I know a girl whose thoughts masquerade as gilded golden trophies, hiding doubt and angry rabble crossing ‘cross her splintered mind. I don’t know her mind at all, and yet I know so much; the rest I fabricate. I don’t know when I hurt her and when I do I can’t retract the words because I don’t know which of them sting, hidden barbs so clear to all the rest.
I love this girl.
And after all these years she remains a clear-cut enigma, my projections falsifying her reality. I forget she has weaknesses, so much do I aspire to what she does, what she says. I don’t understand how someone so incredible can see such warped reflections of themselves, so much so that I, I pose a threat. Lash back, I think. Hurt me like I hurt you. I wouldn’t know what to expect.
Dear, refuse my words. Craft yourself a vessel of barb-proof determinism and push off, sail away. I want your words and mind spread before me, but if I can’t carve a space for myself without cutting too deep when my knife slips sideways, push me out.

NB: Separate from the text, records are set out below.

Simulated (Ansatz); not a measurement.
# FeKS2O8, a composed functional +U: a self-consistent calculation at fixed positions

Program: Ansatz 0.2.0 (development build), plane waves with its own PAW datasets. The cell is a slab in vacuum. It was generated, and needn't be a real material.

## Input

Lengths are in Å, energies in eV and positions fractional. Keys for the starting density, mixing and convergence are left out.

I never thought I was the stronger one. You were always the brighter light, I only tagged along. And to hear that all along you saw me as brighter? My mind reels. I don’t understand. I can’t be who I am without you, because you define me. Every shared tryst, every joke, every silent moment we’ve built together is the foundation of who I am. You have given me so much strength, and now I only hope you’ll let me try to give some back.
But if I ever become an enemy, cut me down.